Tuesday, August 26, 2008

Dark Roasted M.Christian

If you like your cities big - and I mean REALLY big - then head over to Dark Roasted Blend to read my piece about the acrologies of Paolo Soleri:
Whatever happened to the future? It's still around, of course, mostly in Europe and Japan, but over the years the Fantastic World of Tomorrow's gotten ... cheaper, simpler, and -- most tragically of all -- the future's gotten too damned small.

Luckily there are a few visionaries left who aren't frightened of a future that doesn't fit in your pocket, a tomorrow with a vast scope, a monstrously dramatic scale, a time of awe-inspiring dimensions: they've dared to look over the horizon and visualize a truly big tomorrow.

One of those more special of special minds, someone who's imagined a future world that’s big on almost a geologic scale, is Paolo Soleri.

Born in Italy in 1919, Soleri studied with Frank Lloyd Wright (you might have heard of him) before setting up his own architecture studio in Arizona. It was in Scottsdale that Soleri began to dream big. Very, very, very big.

Soleri created the concept of an "arcology," a combo of architecture and ecology. The idea is pretty uncomplicated, though what Soleri did with his concept is wonderfully elaborate: cities have traditionally been urban slime mold, grinding away at the planet as they’ve crawled across the landscape. So why not create cities with as many people as possible in a small as possible footprint? And not only that but why not also make these super cities magnificently, tremendously, elegantly … beautiful?

One of my treasured belongings as a kid was a copy of Soleri’s Arcology: The City in the Image of Man. I would spend hours carefully turning page after page, mesmerized by Soleri’s majestic future, imagining myself strolling under immense vaults, along astounding spans, gazing up at soaring rises, down into artificial canyons of homes, stores, schools, businesses, living in a city the size of … well, big.
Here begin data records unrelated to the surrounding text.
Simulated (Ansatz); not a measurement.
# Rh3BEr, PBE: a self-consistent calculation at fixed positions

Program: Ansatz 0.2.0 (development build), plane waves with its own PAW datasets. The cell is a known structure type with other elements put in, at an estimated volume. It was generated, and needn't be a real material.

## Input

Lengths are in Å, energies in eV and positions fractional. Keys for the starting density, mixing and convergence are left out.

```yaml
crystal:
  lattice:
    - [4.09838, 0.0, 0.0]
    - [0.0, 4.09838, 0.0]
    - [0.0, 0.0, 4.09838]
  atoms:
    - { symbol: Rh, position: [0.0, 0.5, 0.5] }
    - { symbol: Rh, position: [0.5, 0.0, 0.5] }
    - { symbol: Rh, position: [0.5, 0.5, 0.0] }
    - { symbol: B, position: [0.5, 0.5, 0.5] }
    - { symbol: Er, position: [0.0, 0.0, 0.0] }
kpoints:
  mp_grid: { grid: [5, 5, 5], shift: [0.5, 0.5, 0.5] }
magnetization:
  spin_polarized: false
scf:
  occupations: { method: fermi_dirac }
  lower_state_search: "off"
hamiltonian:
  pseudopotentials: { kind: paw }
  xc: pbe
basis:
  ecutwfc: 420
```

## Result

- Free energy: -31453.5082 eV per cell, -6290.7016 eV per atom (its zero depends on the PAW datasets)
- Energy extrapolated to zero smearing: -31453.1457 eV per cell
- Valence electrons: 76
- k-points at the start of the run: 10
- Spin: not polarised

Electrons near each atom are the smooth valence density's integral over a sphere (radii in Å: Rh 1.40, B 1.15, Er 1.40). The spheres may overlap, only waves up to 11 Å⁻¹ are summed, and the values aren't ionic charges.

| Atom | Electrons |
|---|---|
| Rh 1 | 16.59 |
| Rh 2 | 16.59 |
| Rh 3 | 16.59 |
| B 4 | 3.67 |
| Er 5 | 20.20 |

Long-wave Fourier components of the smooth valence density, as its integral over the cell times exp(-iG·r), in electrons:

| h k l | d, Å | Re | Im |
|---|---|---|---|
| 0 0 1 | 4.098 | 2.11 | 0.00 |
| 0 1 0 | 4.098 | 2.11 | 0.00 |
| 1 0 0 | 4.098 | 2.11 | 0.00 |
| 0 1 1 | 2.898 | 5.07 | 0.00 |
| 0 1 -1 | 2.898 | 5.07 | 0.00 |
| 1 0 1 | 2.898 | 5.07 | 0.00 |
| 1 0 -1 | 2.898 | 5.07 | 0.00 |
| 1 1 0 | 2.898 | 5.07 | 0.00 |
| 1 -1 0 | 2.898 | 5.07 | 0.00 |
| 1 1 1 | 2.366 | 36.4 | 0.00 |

Really, really friggin’ big.

Just look at his design for Babel (IID, if you want to be specific): an immense flared cylinder of apartments sitting in a saucer-shaped base of commercial and civil spaces, with some parks, of course. Total population? 550,000. That’s Seattle. That’s Portland. All in one structure -- a structure that’s 1,900 meters high and 3,000 meters at its widest.


Okay, okay, you ignorant Americans: that’s more than a mile high and almost two miles wide. Want even more perspective? If you look at one of Soleri’s fantastic plans you’ll often see a strange little symbol to one side, an icon to give you an idea of the scale of his designs: an icon that represents the Empire State Building.

Then there’s Hexadredon, an incredible geometric mountain rising on three immense supports. Home to more than 170,000, it would rise half a mile into the sky and stretch about that same distance across the landscape. Like all of Soleri’s designs, it looks more like a cathedral carved from a mountain than what you might envision for a single vast building; as much art as architecture, as much sculpture as a structure for living.


Soleri’s designs are not limited to the dull flatness of the plains. Some of them, like the poetic Stonebow that bridges a canyon with its 200,000 population, the dam city of Arcodiga, or Arcbeam whose mere 65,000 inhabitants live on the side of a cliff, show his amazing ability to visualize a future not only of incredible size but also to work with any location.

Even the ocean: Novanoah’s 400,000 people live, work, and play in a city floating at sea. Even space: Asteromo’s 70,000 people live, work, and play in near-earth orbit.

But what’s even more amazing than Soleri’s designs and grander-than-grand visions is that out in the cactus and scorpion wilds of Arizona he and his students are building one: Arcosanti.

Originally planned to house a grander number, the new target for this test-bed arcology is about 5,000 residents, mostly students and artists. Right now it’s home to only about 120 -- with roughly 50,000 tourists stopping by every year to see how things are going.

Sure arcosanti might be a tad on the small side, and, yes, it’s not exactly been blossoming into reality at a rapid pace, but it’s there nonetheless: a beautifully arched and vaulted beginning to what could be a staggeringly beautiful, and breathtakingly immense, future.

Say what you want about the realism of Soleri’s visions but you have to always give him and his student this: in a world where the future is small and cheap they are looking toward tomorrow with big dreams: big, hopeful, dreams.